Hirshberg will be the keynote speaker at the University of New Hampshire’s third annual Social Venture Innovation Challenge finals, set for Friday, Nov. 20 at the University of New Hampshire. He also will be honored as the 2015 NH Social Innovator of the Year.
The SVIC is a competition that rewards participants for the most innovative and sustainable business-oriented solution to a social or environmental problem.
As keynoter, Hirshberg will talk about his idea of social innovation. He defines social entrepreneurship as a means of using business to find and promote solutions to societal or environmental problems.
“To me, social entrepreneurship is a continuous improvement process that starts with thinking differently,” he told NH Business Review.
He believes this concept manifests itself in methods like Stonyfield’s organic purchases, which promote smaller-sized farmers and “chemical-free farmland,” as well as the company’s “innovative waste management system,” which helps reduce pollution.
His SVIC keynote speech will be titled, “Inventing the Future: How Social Entrepreneurship Can and Will Save Our World.”
Using such examples as the expansive organic products industry, he plans to discuss how desirable economic results can also lead to positive societal impacts. The importance in social entrepreneurs crafting public policy will be another subject considered in the speech.
‘Good business’
He also thinks highly of the growth of social innovation in New Hampshire.

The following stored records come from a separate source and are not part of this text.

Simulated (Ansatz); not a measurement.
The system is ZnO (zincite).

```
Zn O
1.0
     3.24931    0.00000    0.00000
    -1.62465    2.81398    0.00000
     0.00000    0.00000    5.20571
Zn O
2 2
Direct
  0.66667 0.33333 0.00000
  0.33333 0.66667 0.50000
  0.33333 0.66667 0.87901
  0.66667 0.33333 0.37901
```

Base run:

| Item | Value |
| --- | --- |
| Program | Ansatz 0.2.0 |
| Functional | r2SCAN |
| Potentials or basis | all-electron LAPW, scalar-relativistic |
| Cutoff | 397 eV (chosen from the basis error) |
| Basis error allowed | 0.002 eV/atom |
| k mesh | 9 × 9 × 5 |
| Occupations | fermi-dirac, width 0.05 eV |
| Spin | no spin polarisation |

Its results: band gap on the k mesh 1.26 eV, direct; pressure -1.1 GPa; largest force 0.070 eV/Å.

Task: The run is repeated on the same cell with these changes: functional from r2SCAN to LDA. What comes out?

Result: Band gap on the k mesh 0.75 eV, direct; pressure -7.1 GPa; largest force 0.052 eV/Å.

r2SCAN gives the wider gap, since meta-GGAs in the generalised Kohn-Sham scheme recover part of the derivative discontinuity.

“New Hampshire has long spawned a plethora of gritty, stubbornly determined entrepreneurs who are committed to using their businesses to improve the world for their customers, employees and other stakeholders,” Hirshberg said.
Some key examples of the state’s socially innovative entrepreneurs and businesses are outdoor apparel maker Timberland, insurer Northeast Delta Dental, Pete and Gerry’s, a provider of organic eggs, and WS Badger, a producer of organic body and skin care products.
In Hirshberg’s view, the opportunities to create successful businesses that solve social problems are “unlimited.”
“Social entrepreneurs embrace the dual notion that business can be the most powerful force to resolve societal ills and that addressing societal ills is good business,” he said.
In the past, Hirshberg – author of the book, “Stirring It Up: How to Make Money and Save the World” – acted as a coach for several SVIC student finalists.
He said he supports the challenge for its encouragement of young entrepreneurs to “be more opportunistic and expansive in thinking about the potential impact of their enterprises.”
The SVIC is designed to encourage the next generation of social entrepreneurs, by engaging aspiring and practicing student and community social entrepreneurs in designing novel, sustainable, business-oriented solutions to some of society’s most pressing social and environmental challenges.
Challenge winners receive awards that help bring needed resources to advance their models.
Following presentations by the finalists beginning at 9 a.m., Hirshberg will speak at 11 a.m. in the Memorial Union Building’s Granite State Room. He will also make the case for why social entrepreneurs need to engage in crafting positive public policy.
Following his address, the winners of the 2015 Social Venture Innovation Challenge will be announced.
Over $25,000 in prizes are given to winners to fund their ideas. Deadline for registration for the SVIC is Nov. 5 at unh.edu/svic.
Attendance at the Nov. 20 challenge finals and his speech is free and open to the public, but registration is required.